Kimley-Horn began as the partnership of two transportation engineers, Bob Kimley and Bill Horn. Kimley came out of the North Carolina State Highway Commission and had previously worked for the City of Greensboro. Eventually, he would return to government work.
Horn was a highly intuitive, creative engineer—the kind of guy who could sketch the transportation plan for a thousand-acre project in pencil on scrap paper and get it right the first time. He loved to teach and did double duty on the faculty at North Carolina State University while nurturing younger professionals at his firm.
After a year, Bill and Bob invited one of Bill's former grad students to join them. Ed Vick was a creative, energetic problem solver whose technical excellence and genial ways built a very loyal clientele. Over the years, he developed friendships across the nation. The three incorporated in February 1967.
Steady growth marked the firm's development through the 1970s and 1980s, with new disciplines being added as new specialists joined the firm. Those specialists—practice builders, we still call them—are given tremendous freedom and corporate support for building their own enterprise within the enterprise. Once a practice builder is on board, he or she can draw on the full resources of the firm to make their practice work.
The number of shareholders also steadily grew, as Bob, Bill, and Ed made ownership available to other members of the firm. It was just plain good business, Ed would say in later years. "If I'd held on to my one-third share, it wouldn't have been worth nearly as much" as his shares became worth after several splits, thanks to the firm's growth.
Starting in the 1990s, ambitious annual and five-year goals fueled the always competitive staff to new achievements. The firm leaped from an ENR ranking of 105 in 1990 to 36 in 2009. It became the nation's leading engineering firm for multi-family residential and retail properties. The firm doubled in size twice in a decade.

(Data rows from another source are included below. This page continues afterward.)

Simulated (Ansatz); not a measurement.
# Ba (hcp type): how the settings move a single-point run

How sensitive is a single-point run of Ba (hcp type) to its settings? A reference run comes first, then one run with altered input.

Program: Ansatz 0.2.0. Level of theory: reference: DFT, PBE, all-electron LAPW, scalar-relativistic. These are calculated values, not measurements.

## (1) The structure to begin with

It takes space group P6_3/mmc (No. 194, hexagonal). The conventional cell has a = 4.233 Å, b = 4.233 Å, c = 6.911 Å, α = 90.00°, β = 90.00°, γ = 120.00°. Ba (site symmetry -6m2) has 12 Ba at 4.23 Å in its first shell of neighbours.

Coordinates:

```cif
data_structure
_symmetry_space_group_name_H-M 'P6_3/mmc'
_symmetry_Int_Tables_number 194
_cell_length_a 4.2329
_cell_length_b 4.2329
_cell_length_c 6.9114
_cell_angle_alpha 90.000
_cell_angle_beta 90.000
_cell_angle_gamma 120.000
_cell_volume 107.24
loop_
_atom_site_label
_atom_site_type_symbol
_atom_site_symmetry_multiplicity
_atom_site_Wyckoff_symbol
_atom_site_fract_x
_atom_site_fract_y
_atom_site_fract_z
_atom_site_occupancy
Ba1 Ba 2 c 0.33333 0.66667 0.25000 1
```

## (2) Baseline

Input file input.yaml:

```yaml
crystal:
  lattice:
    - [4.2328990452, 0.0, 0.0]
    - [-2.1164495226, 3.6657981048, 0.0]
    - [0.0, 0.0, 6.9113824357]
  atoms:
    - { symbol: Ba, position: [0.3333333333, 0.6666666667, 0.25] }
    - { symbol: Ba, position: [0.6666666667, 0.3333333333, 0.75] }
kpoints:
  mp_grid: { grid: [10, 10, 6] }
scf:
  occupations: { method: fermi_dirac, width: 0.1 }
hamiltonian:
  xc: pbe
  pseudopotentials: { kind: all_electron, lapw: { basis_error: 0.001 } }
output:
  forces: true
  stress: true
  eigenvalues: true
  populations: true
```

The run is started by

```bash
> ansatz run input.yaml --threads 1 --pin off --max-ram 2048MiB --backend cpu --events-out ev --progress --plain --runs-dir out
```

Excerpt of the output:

The impending retirement of the last founder in 2001 sparked healthy introspection about what should never change. Five core values and a core purpose were identified. Our business exists, above all, to provide an environment for our people to flourish. But inextricably interwoven are the values of honesty, integrity, and ethics; exceptional client service; high expectations; sharing and caring; and sustained profitability.
Those values and purpose aren't new. In fact, they go all the way back to Bob Kimley and Bill Horn. Our circumstances change, but our character remains the same. And as we move through a new millennium, that just seems right.